Travel Report: Regent’s Park, London.
May 2019. It was a grey afternoon in London and the lazy wanderings of the day had taken The Fairy and I to Regent’s Park, one of London’s six royal greens. Dating back to 1649, the park was first used by that old scoundrel Henry the 8th as a spacious hunting ground. It was called Marleybone Park back in those days and it served as Henry’s personal playground in between hanging peasants and beheading his wives.
May 2019. It was turned into a royal park in 1646 when the famous architect John Nash was asked to whip it into shape by order of then Prince Regent and future King George IV. Over the years a bunch of high-class organizations moved in, such as the Zoological Society and the Royal Botanic Society. Eventually, in 1835, King William IV declared that parts of the park could be opened to the public. But only on two days of the week, no need to go crazy!
May 2019. These days of course everyone’s welcome to Regent’s park, even strange travel bloggers and wide-eyed fairies. The first thing that struck me about the place is the huge variety of birdlife on offer. At first glance it might look like the usual sea of flying rats, or pigeons as people like to call them. But sit down for a bit and you’ll see all sorts, from ducks, swans, geese and canaries to all manner of little birds whose breeds I don’t know because that kind of stuff doesn’t pull my chain.
May 2019. The Fairy and I had some sandwiches we’d grabbed from a local M&S. So we settled in on one of the benches overlooking pretty Regent’s Canal and watched as slowly but surely we were surrounded by a group of positively Hitchcockian creatures. And the message was clear: “we hungry y’all”.
Let it be noted that Regent’s Park birds are not shy! Show them even a glint of goodwill and the pigeons will be on your shoulder and the geese will eat right out of your hand, or even your knee in my case.
The weather that day only seemed to be getting gloomier and gloomier, so not really the right time to take a paddle boat out on Regent Park’s pretty boating lake. Still, it’s well worth popping into The Boathouse Cafe for a drink and a bite, with nice views out over the lake. For more details, check out their website.
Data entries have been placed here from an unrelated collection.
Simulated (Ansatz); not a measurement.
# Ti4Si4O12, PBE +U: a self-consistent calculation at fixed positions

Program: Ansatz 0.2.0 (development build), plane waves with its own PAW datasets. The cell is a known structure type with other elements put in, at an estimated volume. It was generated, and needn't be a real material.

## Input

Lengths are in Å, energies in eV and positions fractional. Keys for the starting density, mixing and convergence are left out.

I was on a mission to show The Fairy as much stereotypically English stuff as I could during her stay in London. So I was really pleased when our ramblings took us to Regent’s Park Cricket Club. The club is for 8-17 year old and is run by volunteers, which is lovely. Hoping we wouldn’t get rained on, the two of us sat watching a game unfold and I failed miserably at adequately explaining the rules. More info can be found on the club here.
It was late afternoon by the time we started looking for an exit to the nearest underground station. Walking along Regent’s Park’s northern edge and the light woodland opened up here and there to reveal little windows into the back of London Zoo. I have a vague memory of my mum and dad taking me here as a kid. As an adult I’m generally unimpressed with zoos, although this one does have a good reputation and has some historical significance. Dating back to 1828, it’s said to be the world’s oldest scientific zoo. Maybe one day I’ll give it a write up.